The Seller is the sole insured of such lender's title insurance policy, and such
lender's title insurance policy is in full force and effect and will be in full
force and effect upon the consummation of the transactions contemplated by this
Agreement. No claims have been made under such lender's title insurance policy,
and no prior holder of the related Mortgage, including the Seller, has done, by
act or omission, anything which would impair the coverage of such lender's title
insurance policy;
(xvi) Except for any defaults of the kind described in
paragraph (iii) above which are not known to the Seller, there is no default,
breach, violation or event of acceleration existing under the Mortgage or the
Mortgage Note and no event which, with the passage of time or with notice and
the expiration of any grace or cure period, would constitute a default, breach,
violation or event of acceleration, and the Seller has not waived any default,
breach, violation or event of acceleration;
(xvii) There are no mechanics' or similar liens or claims
which have been filed for work, labor or material (and no rights are outstanding
that under law could give rise to such lien) affecting the related Mortgaged
Property which are or may be liens prior to, or equal or coordinate with, the
lien of the related Mortgage;
(xviii) All improvements that were considered in determining
the Appraised Value of the related Mortgaged Property lay wholly within the
boundaries and building restriction lines of the Mortgaged Property, and no
improvements on adjoining properties encroach upon the Mortgaged Property;
(xix) The Subsequent Mortgage Loan was (i) originated (as the
term is used for the purposes of the Secondary Mortgage Market Enhancement Act)

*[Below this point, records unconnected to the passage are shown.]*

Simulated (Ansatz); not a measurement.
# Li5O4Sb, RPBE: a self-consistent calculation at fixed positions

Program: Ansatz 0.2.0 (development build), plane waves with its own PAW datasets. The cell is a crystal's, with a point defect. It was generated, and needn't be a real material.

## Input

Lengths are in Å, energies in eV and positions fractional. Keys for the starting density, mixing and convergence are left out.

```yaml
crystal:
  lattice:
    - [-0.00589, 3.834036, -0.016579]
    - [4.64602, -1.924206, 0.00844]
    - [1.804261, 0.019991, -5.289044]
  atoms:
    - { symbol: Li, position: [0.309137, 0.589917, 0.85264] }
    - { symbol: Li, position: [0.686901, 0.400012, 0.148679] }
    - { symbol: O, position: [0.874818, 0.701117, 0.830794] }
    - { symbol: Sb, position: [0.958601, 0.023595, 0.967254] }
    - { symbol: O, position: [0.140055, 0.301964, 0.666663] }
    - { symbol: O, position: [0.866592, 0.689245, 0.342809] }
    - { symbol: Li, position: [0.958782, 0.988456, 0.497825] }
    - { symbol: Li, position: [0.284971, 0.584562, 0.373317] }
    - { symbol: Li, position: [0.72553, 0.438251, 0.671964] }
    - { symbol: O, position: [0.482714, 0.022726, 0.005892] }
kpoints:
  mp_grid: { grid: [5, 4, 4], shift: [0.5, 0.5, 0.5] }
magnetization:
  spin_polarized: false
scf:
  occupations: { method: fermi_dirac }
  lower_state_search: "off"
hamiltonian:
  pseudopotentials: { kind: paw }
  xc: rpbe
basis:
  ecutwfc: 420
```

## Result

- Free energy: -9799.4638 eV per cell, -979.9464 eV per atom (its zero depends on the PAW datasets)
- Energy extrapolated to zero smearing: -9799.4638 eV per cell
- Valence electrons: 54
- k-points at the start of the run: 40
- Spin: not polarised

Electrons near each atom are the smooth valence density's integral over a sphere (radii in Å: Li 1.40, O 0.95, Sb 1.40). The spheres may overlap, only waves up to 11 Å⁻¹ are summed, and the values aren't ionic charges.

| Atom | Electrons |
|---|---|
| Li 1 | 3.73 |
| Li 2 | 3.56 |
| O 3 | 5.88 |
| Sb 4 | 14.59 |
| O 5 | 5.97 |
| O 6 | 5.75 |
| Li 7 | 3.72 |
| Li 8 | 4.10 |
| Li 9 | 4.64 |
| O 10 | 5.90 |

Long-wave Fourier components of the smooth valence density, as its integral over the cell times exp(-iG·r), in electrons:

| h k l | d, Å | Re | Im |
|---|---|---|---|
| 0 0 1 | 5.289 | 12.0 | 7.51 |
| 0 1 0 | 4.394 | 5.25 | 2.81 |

by the Seller or by a savings and loan association, a savings bank, a commercial
bank or similar banking institution which is supervised and examined by a
federal or state authority, or by a mortgagee approved as such by the Secretary
of HUD or (ii) acquired by the Seller directly through loan brokers or
correspondents such that (a) the Subsequent Mortgage Loan was originated in
conformity with
the Seller's underwriting guidelines, (b) the Seller approved the Subsequent
Mortgage Loan prior to funding thereof and (c) the Seller provided the funds
used to originate the Subsequent Mortgage Loan and acquired the Subsequent
Mortgage Loan on the date of origination thereof;
(xx) Principal payments on the Subsequent Mortgage Loan
commenced no more than two (2) months after the proceeds of the Subsequent
Mortgage Loan were disbursed. With respect to the Initial Sub-Pool 2 Loans, the
Subsequent Mortgage Loan bears interest at the Mortgage Interest Rate. With
respect to the Initial Sub-Pool 2 Loans, the Mortgage Note is payable on the
first day (or in the case of certain Second Mortgage Loans, on the fifteenth
day) of each month in Monthly Payments which are changed on each Adjustment Date
to an amount which will amortize the Stated Principal Balance of the Subsequent
Mortgage Loan over its remaining term at the Mortgage Interest Rate. With
respect to the Subsequent Mortgage Loans in Sub-Pool 1, interest on the
Subsequent Mortgage Loan is calculated on the basis of a 360-day year consisting
of twelve 30-day months. With respect to the Initial Sub-Pool 2 Loans, interest
on the Subsequent Mortgage Loan is calculated on the basis of a 360-day year and
the actual number of days in the applicable accrual period. The Mortgage Note
does not permit negative amortization. With respect to the Initial Sub-Pool 2
Loans, the Subsequent Mortgage Loan does not permit the Mortgagor to convert the
Subsequent Mortgage Loan to a fixed rate Subsequent Mortgage Loan;
(xxi) The origination and collection practices used by the
Seller with respect to each Mortgage Note and Mortgage have been in all respects
legal, proper and customary in the mortgage origination and servicing industry.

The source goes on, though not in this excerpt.